ICO Issues Fine for Failure to Comply with Privacy Rules

Bethany Paliga
Bethany Paliga

Published: February 11th, 2022

7 min read

The ICO has this week announced it is fining Tempcover Limited £85,000 for sending a total of 29,970,419 unsolicited direct marketing messages to subscribers without valid consent.


Tempcover Ltd is a company that provides short-term motor insurance and is a controller under data protection law. Mobile UK is an entity representing the interests of mobile subscribers in the UK. Mobile UK has a Spam Reporting Service, and subscribers can report a spam message by forwarding the spam message to Mobile UK. Mobile UK compiles the spam reports on a monthly basis and provides a report to the ICO.


In May 2020, upon analysing the monthly reports provided by Mobile UK, the ICO ascertained that between 1 November 2019 and 18 May 2020 there were a total of 13 complaints received from which Tempcover could be identified, 12 of these were made via the 7726 service and 1 was made directly to the Commissioner. Accordingly, the ICO initiated an investigation against Tempcover.

Enforcement Action

The ICO concluded that between 26th May 2019 and 26th May 2020 subscribers had received 29,970,419 unsolicited direct marketing messages that were sent by Tempcover. These messages were a breach of the Privacy and Electronic Communications Regulations 2003 (PECR).

In order for Tempcover to comply with its obligations under PECR, Tempcover should have either held valid opt-in consent, or relied on the soft opt-in mechanism under PECR which permits the marketing of similar goods and services, provided customers are given the ability to opt-out of that marketing. By failing to provide an opportunity of opting out from direct marketing and making the agreement to marketing a condition of service, it cannot be said that the consent obtained by Tempcover from the subscribers was "freely given" nor could Tempcover rely on the soft-opt in mechanism.

This breach of PECR was considered to be serious due to the high number of messages which were sent. However, the ICO concluded that Tempcover did not deliberately set out to contravene the PECR. Nevertheless, Tempcover was considered to be negligent as "Tempcover knew or ought reasonably to have known that there were risks inherent in its direct marketing activities, given that during the investigation the Commissioner was provided with copies of Tempcover's own training materials which made specific reference to PECR, and the need for compliance with this legislation". The ICO concluded that Tempcover "failed to take reasonable steps to prevent the contraventions".

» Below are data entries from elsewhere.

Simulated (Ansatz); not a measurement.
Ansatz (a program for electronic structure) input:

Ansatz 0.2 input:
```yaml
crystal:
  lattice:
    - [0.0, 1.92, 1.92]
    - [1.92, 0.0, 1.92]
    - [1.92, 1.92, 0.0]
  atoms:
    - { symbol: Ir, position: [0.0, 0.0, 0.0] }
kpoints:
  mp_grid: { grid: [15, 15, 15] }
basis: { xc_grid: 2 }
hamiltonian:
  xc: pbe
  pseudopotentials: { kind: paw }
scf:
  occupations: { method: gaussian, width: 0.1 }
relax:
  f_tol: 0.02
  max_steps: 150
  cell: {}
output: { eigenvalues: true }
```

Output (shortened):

The ICO considered that an aggravating factor in the decision to fine Tempcover was it having financially benefit from the messages, but also ta mitigating factor was that it had incorporated new mechanisms which allow subscribers to opt out of direct marketing at the point which consent is obtained.


This enforcement action demonstrates the ICO'S willingness of imposing fines on organisations who may or may not know that they are engaging in unsolicited marketing. This case is an example of a fine that could have been avoided. The ICO acknowledged that it was open to Tempcover to rely on the soft opt-in mechanism under PECR as it was marketing similar goods and services. However, unfortunately in this case, the ability to opt-out was not provided and therefore the soft opt-in could not apply.